Ben Kamino makes me feel ashamed, in a good way. The dancer and choreographer regularly goes to a place in his performance art that causes some well-shielded part of me to squirm with discomfort, for which I’m grateful. His performance at SummerWorks this year, titled Fathers & Sons, was no exception.
A durational work—short-hand for long and exhausting—that he shared with his father and brother, Kamino catapulted, sagged, and scampered around the space for six hours. It was a heroic effort, even if the role he played was basically the opposite of the hero.
I’ve been interested in Kamino’s work ever since I saw him perform with Sook-Yin Lee in How Can I Forget? last year. As with that piece, in Fathers & Sons he tries to discover some elusive truth in his own life and history, which he attempts to lure into the open by creating a set of conditions and tasks that he and his family could all comfortably perform together.
To that end, the dance was folded into a scene of general creative busyness. Kamino’s brother Alex is a tattoo and mural artist, and he spent the time drawing designs on two walls. Their father Tim occupied himself creating electric automatons with markers attached to draw on the floor. (Several were crushed.)
Kamino extended that studio atmosphere to include the audience, inviting us into an immersive environment spread out with blankets, books, tape decks, and photos, where we could basically do our own thing. People came and went, napped, flipped through pages of tattoo art or continental philosophy, and stared at the ceiling.
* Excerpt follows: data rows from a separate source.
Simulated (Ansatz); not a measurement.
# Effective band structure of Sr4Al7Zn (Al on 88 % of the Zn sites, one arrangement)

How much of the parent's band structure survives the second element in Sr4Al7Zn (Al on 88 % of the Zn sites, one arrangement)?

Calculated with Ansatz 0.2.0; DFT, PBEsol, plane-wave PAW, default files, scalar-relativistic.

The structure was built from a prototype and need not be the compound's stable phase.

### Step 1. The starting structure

But despite Kamino’s generous offer to ignore him, mostly we watched. Kamino is a delicate figure, thin and airy, and he allows himself to float and flutter like a moth going after a light, while at the same time invoking some heaving primordial power that’s screaming to get out. It’s an absorbing contradiction.
It’s wrong to talk about a simple contradiction in Kamino’s dancing, however, because there’s just too much going on. He seems to enter a raw, unfocused state, convulsed by constantly shifting feelings, literally like a baby. I don’t know if it’s technically the ego or the id, but Kamino lets it all out, like a flag in the wind.
This is the aspect of his work that unnerves and excites me, the crazy childish keening that’s probably more likely to find some exalted state—Kamino is an incredible leaper, throwing himself into the air as if he’s actually trying to get up there—but also threatens to wreck and ruin with disappointment.
Meanwhile, Tim and Alex continued their creative production with a quiet clarity that was deeply reassuring and provided a vital context for Kamino’s dancing. They were the mood of the work, Kamino the emotion. As a meditation on experiencing yourself in a family, it worked for me.
An analogy: watching this performance was like staring out over a lake. His father was the deep, still water, his brother the trees throwing lines at the horizon, and Kamino the wind on the surface. Sometimes he’s kicking up waves and sometimes he’s a gentle ripple, but the lake doesn’t change.
Fathers & Sons was a pay-what-you-can durational performance that took place in the Theatre Centre Incubator (1115 Queen Street West) on Saturday, August 9.